Ontario's enforcement program includes a range of audit, investigation and inspection activities.
The Gasoline Tax Act (the Act) provides for numerous fines and penalties for persons who are involved in gasoline activities without authorization. Here are some examples.
Failure to Collect
A collector, importer, wholesaler, or retailer who fails to collect the required tax may be assessed a penalty equal to 110 per cent of the tax not collected.
Further, the Act provides that any collector, importer, wholesaler, or retailer who fails to collect the tax required, is liable upon conviction, to pay a fine equal to three times the tax not collected.
Failure to File
Returns not filed, filed late or with less than the required amount of tax, may result in assessed penalties of 10 per cent of the tax collectable and five per cent of the tax payable.

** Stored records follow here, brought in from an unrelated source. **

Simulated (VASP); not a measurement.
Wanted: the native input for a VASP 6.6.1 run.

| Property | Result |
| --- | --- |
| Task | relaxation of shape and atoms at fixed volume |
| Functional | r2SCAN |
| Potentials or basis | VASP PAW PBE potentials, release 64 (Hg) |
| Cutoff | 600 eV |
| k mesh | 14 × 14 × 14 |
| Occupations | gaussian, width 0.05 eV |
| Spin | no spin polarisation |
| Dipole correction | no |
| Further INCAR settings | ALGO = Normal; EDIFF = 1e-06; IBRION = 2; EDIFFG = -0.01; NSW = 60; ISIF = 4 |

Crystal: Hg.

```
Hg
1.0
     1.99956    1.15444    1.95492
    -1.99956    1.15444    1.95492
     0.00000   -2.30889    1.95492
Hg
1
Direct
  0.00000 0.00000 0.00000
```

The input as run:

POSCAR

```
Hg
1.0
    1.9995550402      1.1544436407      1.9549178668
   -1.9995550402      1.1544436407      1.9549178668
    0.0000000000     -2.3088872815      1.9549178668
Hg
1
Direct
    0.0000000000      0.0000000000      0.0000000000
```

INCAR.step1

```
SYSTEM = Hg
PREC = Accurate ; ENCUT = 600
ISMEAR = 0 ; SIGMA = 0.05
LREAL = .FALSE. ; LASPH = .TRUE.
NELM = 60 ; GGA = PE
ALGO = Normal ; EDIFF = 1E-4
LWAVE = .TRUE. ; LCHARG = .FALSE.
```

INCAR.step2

Excess Unverifiable Losses
The Act provides for the assessment of a penalty where product loss by a collector is found to be in excess of a prescribed threshold. The penalty, if assessed, will be equal to the amount of tax that would have been collectable if the excess unverifiable product loss had been product sold to a consumer in Ontario.
Over a 36 month period, tax collectors are required to reconcile the volume of products in opening inventories, received, or manufactured, with the volume of product, which can be accounted for by way of taxable sales, tax exempt sales, exports, closing inventories and losses from known causes (theft, fire, contamination, reported spillage). Unverifiable losses result when product cannot be accounted for in the reconciliation.